Categories: Community

Amputee players hit the ice

A world champion hockey player wants to bring more awareness to amputees playing the game.

Vernon’s Curt Minard, 33, helped Canada win its sixth consecutive world amputee hockey championship in 2012 in Finland.

Minard, in February, was named the Western Canadian coordinator the Canadian Amputee Hockey Committee, and one of his first efforts is to put on a Western Canadian hockey camp for amputees.

The camp runs April 12 to 14 at Vernon’s Priest Valley Arena, featuring up to 20 players from across Western Canada.

“My goal, and our organization’s goal, is to put disability on the ice and provide an atmosphere for amputees to come out and enjoy the game,” said Minard, who lost his left hand at the wrist in 2008 in a work-related accident near Invermere.

“I decided I really wanted to put something together in the west this year and shed some light and get some young kids out to the camp.”

Running the camp will be Team Canada head coach Jamie McGuire of Toronto with help from Vernon’s Dean McAmmond, a former NHL star who has helped Minard with his own hockey training.

“Dean worked quite a bit with me last year, he’s an outstanding guy,” said Minard.

The camp is an open camp for all amputees of any age and skill level.

The players will hit the ice for their first workout on Friday, April 12, from 3:30 to 5:30 p.m. That will be followed with an early-morning workout Saturday, April 13, from 7:15 to 8:45, and there will be a scrimmage against the Armstrong Safe Hockey League’s men’s division playoff runner-ups, the Jayhawks, from 3:30 to 5:30 p.m.

The camp ends Sunday with a workout from 1:15 to 2:45 p.m.

Attendees will unveil the new Western Canadian Amputee Hockey Committee jerseys at the camp.

Two teenage goalies from northern B.C. and northern Alberta will be at the camp, as will one national team goalie and five or six of Minard’s national squad teammates.

“We want to get these kids involved and keep them interested so, hopefully, one day, they end up on the national team themselves or at least stay in the game and the program,” said Minard.

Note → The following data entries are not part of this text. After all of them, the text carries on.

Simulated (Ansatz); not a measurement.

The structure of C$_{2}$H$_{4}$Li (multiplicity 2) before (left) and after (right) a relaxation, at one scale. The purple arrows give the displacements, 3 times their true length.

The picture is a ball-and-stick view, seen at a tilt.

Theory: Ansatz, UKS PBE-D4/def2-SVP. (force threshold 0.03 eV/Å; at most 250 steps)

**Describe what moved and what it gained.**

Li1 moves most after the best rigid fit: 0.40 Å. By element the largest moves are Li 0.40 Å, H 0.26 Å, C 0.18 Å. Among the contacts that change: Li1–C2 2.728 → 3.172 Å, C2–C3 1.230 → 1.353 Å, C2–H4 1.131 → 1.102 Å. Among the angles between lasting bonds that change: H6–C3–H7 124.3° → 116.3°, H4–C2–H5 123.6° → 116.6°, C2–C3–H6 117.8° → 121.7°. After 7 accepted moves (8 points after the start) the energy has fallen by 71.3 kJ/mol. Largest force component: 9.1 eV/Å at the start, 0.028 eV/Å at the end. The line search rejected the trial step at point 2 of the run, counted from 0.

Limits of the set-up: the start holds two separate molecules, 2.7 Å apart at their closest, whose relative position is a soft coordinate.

All activities are open to the public free of charge.

“My personal goal for this camp is to give some public attention to it,” said Minard, who hopes to entice hockey-loving amputees from the Okanagan to the camp.

As of this week, nobody from the Okanagan had signed up. Anybody interested can contact Minard at

The camp is free. Out-of-town players must pay for their accommodations.